At the end of the Cleveland/Bainbridge game Thursday night at Bellevue Community College, head coach Penny Gienger was practically breathless.
The tilt was exciting enough for fans, but emotions on the Spartan bench were running especially high — no one wanted this to the be final game of the season.
“Oh, man,” a smiling Gienger said between hugs from fans, “that was a great game.”
Bainbridge pulled out a gritty 38-35 win over Issaquah Tuesday to stay alive in the playoffs, but in the opening five minutes of Thursday’s Sea-King District 3A playoff game against Cleveland, it was looking like the Eagles had landed.
Cleveland had already beaten the Lady Spartans twice — a 61-41 win that was Bainbridge’s first loss of the season, and their 54-46 Metro League championship victory little more than two weeks ago.
Bainbridge scored the opening points of the game on two Alice Russell free-throws, but Cleveland ran out a quick 13-2 lead and the Lady Spartans’ hopes for a trip to state were looking grim.
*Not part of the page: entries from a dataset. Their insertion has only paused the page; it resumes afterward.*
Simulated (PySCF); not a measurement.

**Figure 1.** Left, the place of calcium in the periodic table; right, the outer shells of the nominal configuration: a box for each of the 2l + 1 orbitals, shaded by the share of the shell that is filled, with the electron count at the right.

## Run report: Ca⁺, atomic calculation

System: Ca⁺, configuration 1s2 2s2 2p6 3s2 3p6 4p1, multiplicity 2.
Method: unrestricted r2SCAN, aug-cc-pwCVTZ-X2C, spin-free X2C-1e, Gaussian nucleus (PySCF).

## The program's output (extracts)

Allie Picha poured in a pair of foul shots, and a Cleveland turnover turned into a fast-break for Morgan Zajonc, who dished to Haley Wiggins for a left-handed layup to bring the score to 13-6.
Then, it was if someone hit fast-forward on the loser-out game, as both teams ran the floor with reckless abandon. Long shots went wide, steals turned into turnovers and fouls, and simple layups were no longer high-percentage shots.
“They’re so athletic, they make you rush,” Gienger said of the Cleveland pressure. “But we’re good at missing those layups, we’ve been doing it all season.”
Russell drained another pair of free-throws and converted on an in-bounds set play to end an ugly, low-scoring first quarter at 13-10.
The game calmed down a bit in the second, with the Spartans taking better looks at the basket before pulling the trigger.
Tiana Gallagher dropped a spinning hook shot to pull within one, and Russell put the Sparts in the lead with another pair of free-throws.
Cleveland opted to push the pace again, but Bainbridge matched tempo and the two teams traded baskets.
Russell, looking as much like a point guard as a six-footer can, put the ball on the floor at the top of the key and froze an Eagle defender on the dribble-drive — much to the delight of the Bainbridge crowd — before passing off to Picha.
The sophomore guard missed the layup, but was fouled mid-air. Picha made one, and missed one, before Cleveland’s Ophelia Whitfield sank a jumper to bring the tally to 18-15.
Nakeya Isabell cut through the lane to put Cleveland up by five, but Russell answered by gathering the rebound on her own missed shot and put in a layup.
Picha picked off the Eagles’ inbound pass but walked to negate the turnover. She made up for the gaff, however, by knocking in a spectacular full-speed, off-balance shot from the right side to bring the Spartans back within one.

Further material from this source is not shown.